I've organized my PPC and display advertising a few different ways based on trial and error. For a time, I had everything in one program, and then I branched out to having separate programs for separate PPC campaigns or display partners. A lot of it depends on the granularity of tracking you desire. If you go with separate programs for individual ads, you'll be able to associate conversions and revenue much more easily to an individual ad unit, but the tradeoff is increased complexity in your Marketo instance, and potentially for your sales team, who instead of having a couple of campaign codes to remember, now have a whole slew of codes to keep track of.

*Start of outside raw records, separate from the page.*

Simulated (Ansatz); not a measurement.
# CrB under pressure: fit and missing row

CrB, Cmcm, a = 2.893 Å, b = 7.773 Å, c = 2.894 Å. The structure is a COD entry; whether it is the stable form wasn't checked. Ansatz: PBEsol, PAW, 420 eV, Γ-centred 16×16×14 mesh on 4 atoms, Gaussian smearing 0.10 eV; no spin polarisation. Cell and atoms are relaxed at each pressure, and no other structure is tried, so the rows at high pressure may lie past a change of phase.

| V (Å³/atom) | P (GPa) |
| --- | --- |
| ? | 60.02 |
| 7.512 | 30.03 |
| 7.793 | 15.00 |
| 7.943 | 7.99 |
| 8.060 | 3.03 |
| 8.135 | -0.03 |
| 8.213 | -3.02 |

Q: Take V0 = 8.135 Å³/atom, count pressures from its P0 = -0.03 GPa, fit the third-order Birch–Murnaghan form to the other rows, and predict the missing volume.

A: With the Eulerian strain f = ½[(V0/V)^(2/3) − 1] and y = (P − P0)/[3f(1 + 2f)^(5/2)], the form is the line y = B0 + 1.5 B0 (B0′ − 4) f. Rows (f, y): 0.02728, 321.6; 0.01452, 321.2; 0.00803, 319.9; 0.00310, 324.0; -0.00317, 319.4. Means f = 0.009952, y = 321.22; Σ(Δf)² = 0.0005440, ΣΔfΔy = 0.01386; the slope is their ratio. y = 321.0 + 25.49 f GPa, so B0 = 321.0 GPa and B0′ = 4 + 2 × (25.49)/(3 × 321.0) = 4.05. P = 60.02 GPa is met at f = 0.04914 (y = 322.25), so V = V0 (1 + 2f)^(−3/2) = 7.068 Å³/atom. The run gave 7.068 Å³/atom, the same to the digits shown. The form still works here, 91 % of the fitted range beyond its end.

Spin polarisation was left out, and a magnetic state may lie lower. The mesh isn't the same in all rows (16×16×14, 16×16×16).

I found the approach that worked best for me (so far) is to have a separate program for each advertising type or partner. So I have one for AdWords, one for AdCenter, and one for each of my display and retargeting platforms. In each of those, I use manually tagged URLs using UTM parameters (a pain if you have a huge campaign with a lot of ads, I know), and using cookies to capture the URL variables and populate them into hidden fields once a form is submitted (guide to doing this here).

Then, on the reporting end, I have less than 10 campaign codes I’m looking at, and if I need to see detailed comparisons, I can simply sort by the various UTM variable fields (aka if I wanted to compare sales performance of a leaderboard vs skyscraper display ad, or keyword a vs keyword B). You could do this in salesforce reports, or even within the revenue cycle explorer reports.

Hope this helps!

6 replies

April 25, 2013
Itay, we don't use separate programs to track different ads beacuse we use Google Analytics and goal completion pages to give us the macro view of the performance of different ads.   We have separate programs for Google Paid Search, Google Remarketing Ads and Google Contextual Ads, for overall channel performance tracking. You could combine the 2 ad programs into 1 if you want to further simplify. 

The Referrer constraint should work for the visit to the LP, but not to the form page in the iframe.
Accepted solution
April 25, 2013
I generally steer clear of the iframe implementation of Marketo forms, as it tends to be messy when you want to do tracking like this later (for the parent URL issue you specify).  Ordinarily I’d say to either use Marketo landing pages for this, or use the more flexible form integrations into non Marketo pages (great info on these different types in the “Advanced Forms: The Ins and Outs” session at the summit, slides to be posted in the next few weeks)

I've organized my PPC and display advertising a few different ways based on trial and error. For a time, I had everything in one program, and then I branched out to having separate programs for separate PPC campaigns or display partners. A lot of it depends on the granularity of tracking you desire. If you go with separate programs for individual ads, you'll be able to associate conversions and revenue much more easily to an individual ad unit, but the tradeoff is increased complexity in your Marketo instance, and potentially for your sales team, who instead of having a couple of campaign codes to remember, now have a whole slew of codes to keep track of.

I found the approach that worked best for me (so far) is to have a separate program for each advertising type or partner. So I have one for AdWords, one for AdCenter, and one for each of my display and retargeting platforms. In each of those, I use manually tagged URLs using UTM parameters (a pain if you have a huge campaign with a lot of ads, I know), and using cookies to capture the URL variables and populate them into hidden fields once a form is submitted (guide to doing this here).

Then, on the reporting end, I have less than 10 campaign codes I’m looking at, and if I need to see detailed comparisons, I can simply sort by the various UTM variable fields (aka if I wanted to compare sales performance of a leaderboard vs skyscraper display ad, or keyword a vs keyword B). You could do this in salesforce reports, or even within the revenue cycle explorer reports.

Hope this helps!
Michelle_Tizian
Level 10
April 25, 2013
Thanks Elliott and Jeff, you gave me some ideas.  I created 2 different programs for our PPC campaigns and the main reason I did it that way is because our promotion is for 2 different types of products and the target area is Europe and the other is Asia.  It's just easier for me to look at the program reports when they are separate. 
April 26, 2013
Agree with Elliott's approach.
  • Use Google Analytics to track individual ad & keyword performance.
  • Use Marketo Programs & SFDC Campaigns to track channel performance to opportunities.
Itay_Billet4
Level 8
May 1, 2013
Great answers, thank you all!
September 17, 2014
Hey Jeff,

We are having some difficulties around this topic now and I really wanted to check out the guide you hyperlinked to, but the link comes up with an error. I wanted to see if you remember where that was so I can go track it down.

Any help would be appreciated! Thanks!